Leader-Follower Formation Control Using Vision and Radio Sensors for Mobile Robotic Networks

Department of Electrical Engineering and Computer Science

Leader-Follower Formation Control Using Vision and Radio Sensors for Mobile Robotic Networks

Overview

We consider the case of leader-follower formation of mobile robotic vehicles equipped with vision and software-defined radio sensors. By formation control, we simply mean the problem of controlling the relative positions and orientations of the robots in a group, while allowing the group to move as a whole. We consider scenarios where there is no global positioning system, and the sensing modalities are vision and radio signals. We build and demonstrate formation control to maximize wireless network coverage with three to five car-like robots that move as a team to maintain link connectivity between any pair of nodes in the network of robots. Distance and link quality between the robots are measured with received signal strength information (RSSI), omnidirectional cameras and augmented reality tags when the robots are in line of sight with each other. The leader robot is controlled via an Android application. The follower robots use visual information from an on-board camera and calculate RSSI with GNU Radio software from an Adalm-Pluto software-defined radio.

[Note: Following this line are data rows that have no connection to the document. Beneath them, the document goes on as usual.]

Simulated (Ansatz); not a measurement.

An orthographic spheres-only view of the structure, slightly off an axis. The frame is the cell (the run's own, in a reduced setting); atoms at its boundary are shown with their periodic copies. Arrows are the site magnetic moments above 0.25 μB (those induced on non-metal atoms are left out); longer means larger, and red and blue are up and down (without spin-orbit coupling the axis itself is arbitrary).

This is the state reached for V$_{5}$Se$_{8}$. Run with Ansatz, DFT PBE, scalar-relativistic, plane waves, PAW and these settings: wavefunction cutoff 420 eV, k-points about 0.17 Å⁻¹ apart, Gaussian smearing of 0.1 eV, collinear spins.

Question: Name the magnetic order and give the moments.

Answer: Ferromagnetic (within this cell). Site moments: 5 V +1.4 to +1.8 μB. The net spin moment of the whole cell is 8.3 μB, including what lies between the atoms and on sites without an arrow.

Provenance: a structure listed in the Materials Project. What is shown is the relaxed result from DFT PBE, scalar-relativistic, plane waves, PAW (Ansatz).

Community Benefit: Coordination of multiple mobile robots has applications in industrial manufacturing, disaster response, and military surveillance. Networks of robots are already experimentally applied and tested in a range of applications such as search-and-rescue, firefighting, underground mining, and exploration of unknown environments. Communication links between the robots in such scenarios can be very dynamic and unreliable, thereby require special attention for efficient operation. This requires careful movement and formation control to maintain good link qualities among the robots.